We all do it and we all don't do it. That is to say, we all, at least sometimes, treat others unlike the way we wish to be treated: with unkindness. Alternatively, we all neglect, not unusually, to utter that kind word for usually one of just several reasons. Perhaps we don't possess confidence in articulating the needed remark. Or we aren't paying full attention to the emotional need of a particular person at a particular moment. Or we are thinking exclusively of our own desires then and there. Or, rarer but certainly not unheard of, we know the agony of our fellow pilgrim but we take pleasure in his trials while silence enshrouds our devilish delight, giving our suffering fellow man no apparent cause for protest as we sneak away, free from reproach or illusorily, for the moment, from responsibility. Or worst of all, we simply don't give a tinker's damn (or a plain one). How many moments do we endure or allow to happen, that are converted into days, then months, then years and finally for some, into lifetimes that are devoid of the kind word, the compassionate communication, the enquiry that expresses caring?

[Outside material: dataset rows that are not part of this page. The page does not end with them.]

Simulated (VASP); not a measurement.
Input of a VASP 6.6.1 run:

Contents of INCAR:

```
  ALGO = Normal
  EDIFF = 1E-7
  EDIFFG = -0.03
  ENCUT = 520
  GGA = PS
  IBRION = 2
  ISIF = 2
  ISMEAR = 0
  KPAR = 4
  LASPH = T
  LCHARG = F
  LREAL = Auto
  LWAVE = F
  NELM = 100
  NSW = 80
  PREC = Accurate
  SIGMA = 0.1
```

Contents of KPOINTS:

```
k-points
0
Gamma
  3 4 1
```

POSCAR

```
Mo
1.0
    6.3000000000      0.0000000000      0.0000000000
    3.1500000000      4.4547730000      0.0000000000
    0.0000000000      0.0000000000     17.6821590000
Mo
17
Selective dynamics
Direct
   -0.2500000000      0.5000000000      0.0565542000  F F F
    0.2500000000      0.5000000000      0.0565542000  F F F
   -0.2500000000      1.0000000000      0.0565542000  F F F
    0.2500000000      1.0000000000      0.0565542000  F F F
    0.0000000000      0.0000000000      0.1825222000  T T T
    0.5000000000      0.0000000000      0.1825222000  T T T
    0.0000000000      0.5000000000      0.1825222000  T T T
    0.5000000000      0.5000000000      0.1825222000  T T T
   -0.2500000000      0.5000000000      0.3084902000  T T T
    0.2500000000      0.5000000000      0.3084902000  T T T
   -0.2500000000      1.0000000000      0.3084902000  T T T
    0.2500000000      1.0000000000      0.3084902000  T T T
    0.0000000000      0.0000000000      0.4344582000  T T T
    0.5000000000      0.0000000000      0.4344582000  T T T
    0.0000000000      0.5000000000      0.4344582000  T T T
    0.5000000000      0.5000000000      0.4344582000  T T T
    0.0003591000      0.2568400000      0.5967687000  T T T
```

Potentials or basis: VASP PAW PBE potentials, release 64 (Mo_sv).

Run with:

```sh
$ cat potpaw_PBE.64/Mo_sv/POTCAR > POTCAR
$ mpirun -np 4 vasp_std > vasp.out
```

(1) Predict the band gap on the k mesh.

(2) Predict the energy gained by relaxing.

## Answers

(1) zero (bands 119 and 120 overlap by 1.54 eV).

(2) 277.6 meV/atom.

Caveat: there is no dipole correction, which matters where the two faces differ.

Many silences are good and necessary, I'll grant. Life might quickly devolve into a suffocating existence if one and all assumed the role of a nanny with hands and nose as invading, clawing paws and poking instrument of enslaving possessiveness: concern corrupting into cajoling or even coercion, causing privacy and peace to be lost forever. Contrastingly, we all know about modernity's vaunted and coveted "space" and how inviolate we deem our privacy and autonomy: the freedom to sit in our own room, to think our own thoughts and to derive satisfaction from the fact (or to pretend) that we have licked that old bogeyman of loneliness and have raised victoriously, the arm of its far more socially attractive cousin: aloneness. After all, we have self-help guides, gurus of the contemplative life and other champions of meditation to, in turn, hold our hands (but, alas! not literally).
Ah, the Golden Mean, as well as the Golden Rule: down with both subjugation and freedom's isolation. How do we help without hindering, heal without bringing to heel? Is love a broken gift, long since smashed, when and if the useless remembrance to stamp "Fragile: Handle With Care" on it is at last heeded? This I know: there is no such thing as too small a kindness. This should cheer those who suppose their gifts trash. It is more difficult to believe in the converse: that there is no such thing as too great an unkindness. Christianity teaches this, but it's a hard lesson. And the world clearly has not or will not yet learn it.